No more PYTHON_TARGETS in single-r1

Since its inception in 2012, python-single-r1 has been haunting users with two sets of USE flags: PYTHON_TARGETS and PYTHON_SINGLE_TARGET. While this initially seemed a necessary part of the grand design, today I know we could have done better. Today this chymera is disappearing for real, and python-single-r1 are going to use PYTHON_SINGLE_TARGET flags only.

I would like to take this opportunity to explain why the eclass has been designed this way in the first place, and what has been done to change that.

Why PYTHON_SINGLE_TARGET?

Why did we need a second variable in the first place? After all, we could probably get away with using PYTHON_TARGETS everywhere, and adding an appropriate REQUIRED_USE constraint.

Back in the day we have established that for users’ convenience we need to default to enabling one version of Python 2 and one version of Python 3. If we enabled only one of them, the users would end up having to enable the other for a lot of packages. On the other had, if we combined both with using PT for single-r1 packages, the users would have to disable the extra implementation for a lot of them. Neither option was good.

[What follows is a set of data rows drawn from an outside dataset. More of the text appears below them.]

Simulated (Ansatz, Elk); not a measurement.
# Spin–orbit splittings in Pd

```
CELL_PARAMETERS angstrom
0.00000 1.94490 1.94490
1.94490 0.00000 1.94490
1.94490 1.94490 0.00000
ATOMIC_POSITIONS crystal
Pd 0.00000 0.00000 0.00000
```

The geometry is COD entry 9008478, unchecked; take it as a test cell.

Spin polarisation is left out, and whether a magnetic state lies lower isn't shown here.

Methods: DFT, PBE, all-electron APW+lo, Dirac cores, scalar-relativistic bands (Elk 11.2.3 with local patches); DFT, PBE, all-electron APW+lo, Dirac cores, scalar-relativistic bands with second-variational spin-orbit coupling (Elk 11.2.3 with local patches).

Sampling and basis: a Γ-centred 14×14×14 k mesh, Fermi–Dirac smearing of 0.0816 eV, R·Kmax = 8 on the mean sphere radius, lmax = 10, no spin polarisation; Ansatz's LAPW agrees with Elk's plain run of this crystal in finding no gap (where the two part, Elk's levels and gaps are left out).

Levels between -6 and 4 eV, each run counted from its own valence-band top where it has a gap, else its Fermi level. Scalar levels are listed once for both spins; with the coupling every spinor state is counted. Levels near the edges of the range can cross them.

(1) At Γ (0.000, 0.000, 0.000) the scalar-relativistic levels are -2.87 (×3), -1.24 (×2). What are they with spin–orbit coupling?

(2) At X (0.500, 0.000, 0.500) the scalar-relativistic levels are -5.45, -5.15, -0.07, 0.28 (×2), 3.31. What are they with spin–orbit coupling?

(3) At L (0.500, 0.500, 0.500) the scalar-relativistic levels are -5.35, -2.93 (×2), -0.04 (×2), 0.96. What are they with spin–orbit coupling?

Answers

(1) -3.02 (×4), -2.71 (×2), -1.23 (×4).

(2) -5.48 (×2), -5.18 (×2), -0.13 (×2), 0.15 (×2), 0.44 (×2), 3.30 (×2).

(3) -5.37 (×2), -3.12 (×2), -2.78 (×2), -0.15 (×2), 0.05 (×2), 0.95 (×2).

The primary purpose of PYTHON_SINGLE_TARGET was to provide a parallel sensible setting for those packages. It was not only to make the default work out of the box but also to let users change it in one step.

Today, with the demise of Python 2 and the effort to remove Python 2 from default PT, it may seem less important to keep the distinction. Nevertheless, a number of developers and at least some users keep multiple versions of Python in PT to test their packages. Having PST is still helpful to them.

Why additional PYTHON_TARGETS then?

PST is only half of the story. What I explained above does not justify having PYTHON_TARGETS on those packages as well, and a REQUIRED_USE constraint to make them superset of enabled PST. Why did we need to have two flag sets then?

The answer is: PYTHON_USEDEP. The initial design goal was that both python-r1 eclasses would use the same approach to declaring USE dependencies between packages. This also meant that this variable must work alike on dependencies that are multi-impl and single-r1 packages. In the end, this meant a gross hack.

Without getting into details, the currently available USE dependency syntax does not permit directly depending on PT flags based on PST-based conditions. This needs to be done using the more verbose expanded syntax:

pst2_7? ( foo[pt2_7] )
pst3_7? ( foo[pt3_7] )

While this was doable back in the day, it was not possible with PYTHON_USEDEP-based approach. Hence, all single-r1 packages gained additional set of flags merely to construct dependencies conveniently.

What is the problem with that?

I suppose some of you see the problem already. Nevertheless, let’s list them explicitly.

Firstly, enabling additional implementations is inconvenient. Whenever you need to do that, you need to add both PST and PT flags.

Secondly, the PT flags are entirely redundant and meaningless for the package in question. Whenever your value of PT changes, all single-r1 packages trigger rebuilds even if their PST value stays the same.

Thirdly, the PT flags overspecify dependencies. If your PT flags specify multiple implementations (which is normally the case), all dependencies will also have to be built for those interpreters even though PST requires only one of them.

The solution

The user-visible part of the solution is that PYTHON_TARGETS are disappearing from single-r1 packages. From now on, only PYTHON_SINGLE_TARGET will be necessary. Furthermore, PT enforcement on dependencies (if necessary) will be limited to the single implementation selected by PST rather than all of PT.

The developer-oriented part is that PYTHON_USEDEP is no longer valid in single-r1 packages. Instead, PYTHON_SINGLE_USEDEP is provided for dependencies on other single-r1 packages, and PYTHON_MULTI_USEDEP placeholder is used for multi-impl packages. The former is available as a global variable, the latter only as a placeholder in python_gen_cond_dep (the name is a bit of misnomer now but I’ve decided not to introduce additional function).

All existing uses have been converted, and the eclasses will now fail if someone tries to use the old logic. The conversion of existing ebuilds is rather simple:

  1. Replace all ${PYTHON_USEDEP}s with ${PYTHON_SINGLE_USEDEP} when the dep is single-r1, or with ${PYTHON_MULTI_USEDEP} otherwise.
  2. Wrap all dependencies containing ${PYTHON_MULTI_USEDEP} in a python_gen_cond_dep. Remember that the variable must be a literal placeholder, i.e. use single quotes.

An example of the new logic follows:

RDEPEND="
  dev-libs/libfoo[python,${PYTHON_SINGLE_USEDEP}]
  $(python_gen_cond_dep '
    dev-python/foo[${PYTHON_MULTI_USEDEP}]
    dev-python/bar[${PYTHON_MULTI_USEDEP}]
  ')
"

If you get the dependency type wrong, repoman/pkgcheck will complain about bad dependency.